H: Does the principle of complete induction imply the well-ordering principle Proof: Assume the PCI. Let $T$ be a nonempty subset of $\mathbb{N}$. Then $T$ has some element $x$. Then $\{1,2,...,x-1\}$ is a subset of $\mathbb{N} - T$. By the PCI, $x$ is an element of $\mathbb{N}-T$. This is a contradiction, because $x$ is an element of $T$ and $x$ is an element of $\mathbb{N}-T$. Therefore $T$ has a smallest element. Is this proof valid? AI: The proof is not valid. You use the Well-Ordering principle to prove the Well-Ordering Principle. In particular you choose an x, and then you assume that $\mathbb{N} - T$ contains all elements less than x, which can only happen if x was the smallest element to begin with.
H: Proof that changing a finite number of terms in a series does not change where or not it converges I want to prove the following theorem: Changing a finite number of terms in a series does not change whether or not it converges, although it may change the value of its sum if it does converge I don't know how to begin as I am not sure how to translate that statement into symbols. Furthermore, I am not sure what "Changing a finite number of terms" means. Does it mean changing the value of a particular term or omitting it entirely or something else? Please advise. AI: Suppose $x_n \to x$. This means for all $\epsilon>0$ there exists some $N$ such that if $n \ge N$, then $\|x_n-x\| < \epsilon$. Now suppose $x'_n$ is a sequence such that for $n \ge M$, then $x'_n = x_n$. Let $\epsilon>0$, there exists some $N$ that 'works' for the original sequence $x_n$. Now take $N'= \max(N,M)$. Then if $n \ge N'$, we have $\|x'_n -x\| < \epsilon$. Hence $x'_n \to x$. Now consider a convergent series $\sum_n x_n$. If we let $s_n = x_1+...+x_n$, then we have $s_n \to s$. Now consider the series $\sum_n x'_n$, where for $n \ge M$, then $x'_n = x_n$. Let $s'_n = x'_1+...+x'_n$. Note that for $n \ge M$, we have $s'_n -s'_{M-1} = x'_M+...x'_n = x_M+...x_n$, and so $s'_n -s'_{M-1} = s_n -s_{M-1} \to s -s_{M-1}$. Hence $s'_n \to (s -s_{M-1}+s'_{M-1})$.

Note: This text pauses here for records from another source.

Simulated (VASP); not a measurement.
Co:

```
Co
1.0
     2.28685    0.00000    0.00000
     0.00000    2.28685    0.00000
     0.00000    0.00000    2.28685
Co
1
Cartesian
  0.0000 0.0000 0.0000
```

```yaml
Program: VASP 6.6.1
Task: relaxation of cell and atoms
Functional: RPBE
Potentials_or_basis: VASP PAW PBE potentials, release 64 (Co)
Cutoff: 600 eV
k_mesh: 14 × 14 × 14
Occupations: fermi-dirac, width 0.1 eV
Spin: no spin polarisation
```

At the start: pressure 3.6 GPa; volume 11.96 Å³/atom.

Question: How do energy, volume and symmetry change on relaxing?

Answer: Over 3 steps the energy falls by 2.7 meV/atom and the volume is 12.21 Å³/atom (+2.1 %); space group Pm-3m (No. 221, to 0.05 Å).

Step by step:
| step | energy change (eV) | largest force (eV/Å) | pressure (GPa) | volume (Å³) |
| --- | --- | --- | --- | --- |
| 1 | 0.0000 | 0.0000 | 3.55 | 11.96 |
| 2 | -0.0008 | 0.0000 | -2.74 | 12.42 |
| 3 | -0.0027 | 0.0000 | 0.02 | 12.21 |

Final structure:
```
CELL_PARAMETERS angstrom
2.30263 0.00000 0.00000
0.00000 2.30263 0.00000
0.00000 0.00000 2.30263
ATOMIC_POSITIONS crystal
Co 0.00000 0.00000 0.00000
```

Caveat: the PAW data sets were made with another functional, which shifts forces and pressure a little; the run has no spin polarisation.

H: Drawing a lattice for a set partially ordered by divisibility I am a little bit confused as to how I would draw a lattice for the set $S= \{1,2,3,4,6,9,12,18\} $when it is partially ordered by divisibility. I was able to prove that it has a greatest lower bound, and a least upper bound for all elements $x,y \in S$. I believe my proof is correct, and by having these two bounds, the set is therefore a lattice. I am just a bit confused as to how I would draw it. AI: Just how are you confused about drawing the lattice? Here's how I did it. I started by putting 1 at the bottom, since it's the least element of the lattice, it divides everything. Since 2 and 3 are divisible by 1, but not by each other, I put 2 one cm northwest of 1, I put 3 one cm northeast of 1, and draw lines from 2 to 1 and from 3 to 1. Since 6 is divisible by everything so far, I put 6 one cm NE of 2 (and one cm NW of 3) and draw lines from 6 to 2 and from 6 to 3. Of course I don't draw a line from 6 to 1. I now have a diamond, with 1 at the bottom, 2 and 3 on the sides, 6 at the top. Next I look at 4: divisible by 1 and 2, not divisible by 3 or 6. So I put 4 one cm NW of 2, and draw a line from 4 to 2. 12 is divisible by everything so far. I put 12 one cm NE of 4 (and NW of 6), and draw lines from 12 to 4 and from 12 to 6. 9 is divisible by 1 and 3, but not divisible by 2, 4, 6, or 12. I put 9 one cm NE of 3, and draw a line from 9 to 3. 18 is divisible by 6 and 9, and therefore also by 1, 2, and 3; but 18 is not divisible by 4 or 12. I put 18 one cm NE of 6 (NW of 9) and draw lines from 18 to 6 and 9. That's the diagram. I'd draw it for you if I knew how. Looking at the diagram, it's easy to see that it's a lower semilattice, meaning that any two elements have a greatest lower bound. It's also easy to see that it's not an upper semilattice (and therefore not a lattice); the pairs {4,9}, {4,18}, {9,12}, and {12,18} do not have least upper bounds. By the way, what did you think was the least upper bound of 12 and 18? Maybe there was a typo in your question, and 36 was supposed to be an element of S?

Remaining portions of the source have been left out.